I used to think “talking to and listening to God” was the only definition of prayer. It sounded simple enough and neat and tidy. It made the whole thing sound easy, which is why I felt such an enormous amount of guilt when it never felt easy for me. Prayer was something I never did enough and if I ever did get prayer time in I worried that I wasn’t praying deeply enough or holy enough or selflessly enough. So, I don’t pray enough and I don’t pray the right way.
I like to imagine what God thinks of us beating ourselves up for not giving ourselves to Him the right way. I’m getting to know Him better these days and one way I do that is by remembering He is our Father. I can relate to him a little that way because I am a mother. How I feel about my kids must be some smaller scale example of how He feels about me. When my children work to be the best version of themselves you will not find me focusing on the ways they fell short. My children’s efforts are so pleasing to me. So pleasing. The efforts themselves are enough, even. I’m learning that God probably just wants to embrace us and remind us how much our efforts delight Him. It must please our Lord so much that we desire to be better and do more even when we fail. Our efforts must mean something to Him because my children’s efforts mean so much to me.
Prayer is Already Happening
I’m starting to wonder if that earlier definition of prayer (“talking to and listening to God”) isn’t selling prayer short. Is it putting us in the position to do some thing? Maybe prayer isn’t something you do at all. What if prayer is something already being done, it’s something we enter into. Prayer is being exactly where you are when you’re there. The deepest prayerful experiences I’ve had, have been during moments when I’m simply paying attention.
Prayer happens when I try to steal a few minutes alone with the Lord, but I’m interrupted. My oldest baby wakes up a few minutes earlier than normal and she’s crying because of a bad dream. The real prayer begins when I shut my Bible and I’m completely available to her. Prayer is wiping her tears away. A younger Diana would’ve thought my daughter was interrupting my prayer time but I know now that I was being invited into something deeper and harder and more sacrificial.
One was a moment I was trying to create and another was a moment the Lord was inviting me into. When we are completely present and paying attention to the people and events around us we are communicating with God. We are praying.
A couple weeks ago I watched Just Mercy a movie based on a true story starring Jamie Foxx. There is a moment in that movie when a man on death row is executed. I was so sorrowful when watching that part of the movie that I had to pause it and sob into my shirt. I cried for that man and I cried for all of the men like him who have lost their lives in that way. I cried for God who must be so incredibly sad when we treat one another that way in the name of justice. I cried. And those tears joined me to Him and to everything and to everyone. The sorrow I felt allowed me to participate in some bigger thing already happening.

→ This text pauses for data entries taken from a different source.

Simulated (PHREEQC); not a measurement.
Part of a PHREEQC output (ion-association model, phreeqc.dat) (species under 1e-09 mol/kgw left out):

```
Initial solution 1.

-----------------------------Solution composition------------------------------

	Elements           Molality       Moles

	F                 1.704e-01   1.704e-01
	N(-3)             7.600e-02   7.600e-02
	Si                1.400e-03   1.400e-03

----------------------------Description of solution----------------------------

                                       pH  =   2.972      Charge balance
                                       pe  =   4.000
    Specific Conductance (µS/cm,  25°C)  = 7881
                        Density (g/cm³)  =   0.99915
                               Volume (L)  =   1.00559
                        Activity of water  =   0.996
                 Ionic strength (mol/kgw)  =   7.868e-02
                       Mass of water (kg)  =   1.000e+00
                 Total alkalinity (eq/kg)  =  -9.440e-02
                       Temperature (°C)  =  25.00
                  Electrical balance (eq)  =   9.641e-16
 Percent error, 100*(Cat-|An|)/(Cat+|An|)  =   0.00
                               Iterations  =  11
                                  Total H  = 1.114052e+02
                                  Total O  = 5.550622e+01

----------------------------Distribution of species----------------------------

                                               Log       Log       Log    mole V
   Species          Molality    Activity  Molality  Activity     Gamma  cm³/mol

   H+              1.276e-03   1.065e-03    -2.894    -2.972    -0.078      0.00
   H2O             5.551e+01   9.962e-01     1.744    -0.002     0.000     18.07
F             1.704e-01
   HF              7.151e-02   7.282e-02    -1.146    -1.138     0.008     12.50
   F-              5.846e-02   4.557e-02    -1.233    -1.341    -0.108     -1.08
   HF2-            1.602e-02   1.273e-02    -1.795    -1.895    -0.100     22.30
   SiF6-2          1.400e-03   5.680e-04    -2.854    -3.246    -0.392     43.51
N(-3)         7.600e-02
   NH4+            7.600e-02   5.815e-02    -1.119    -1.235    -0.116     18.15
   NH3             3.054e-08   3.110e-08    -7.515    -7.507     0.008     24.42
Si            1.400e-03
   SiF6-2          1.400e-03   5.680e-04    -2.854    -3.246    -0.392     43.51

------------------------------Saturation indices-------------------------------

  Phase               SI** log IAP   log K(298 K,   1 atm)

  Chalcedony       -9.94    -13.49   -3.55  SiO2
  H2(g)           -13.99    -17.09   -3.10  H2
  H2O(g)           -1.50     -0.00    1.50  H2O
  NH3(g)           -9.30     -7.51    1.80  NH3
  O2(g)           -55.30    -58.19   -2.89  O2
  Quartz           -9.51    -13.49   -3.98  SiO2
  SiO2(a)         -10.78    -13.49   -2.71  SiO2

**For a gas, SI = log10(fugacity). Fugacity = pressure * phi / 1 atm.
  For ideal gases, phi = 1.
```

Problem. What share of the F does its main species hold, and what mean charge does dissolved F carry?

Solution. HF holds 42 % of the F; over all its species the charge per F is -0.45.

It was the deepest prayerful experience I’ve had in a while and I said nothing and I heard nothing and it began while watching a movie. There’s nothing wrong with talking to God and listening for His voice. I imagine praying that way brings Him great joy, too, knowing that we’ve carved time out of our day for Him. I just think that it’s important that we not miss out on opportunities for prayer already unfolding all around us. When someone who you love dies and you feel deep, deep pain and are overwhelmed by sadness so thick that you literally are unable to pray, maybe you already are praying. It’s nothing you have to do because it’s already happening.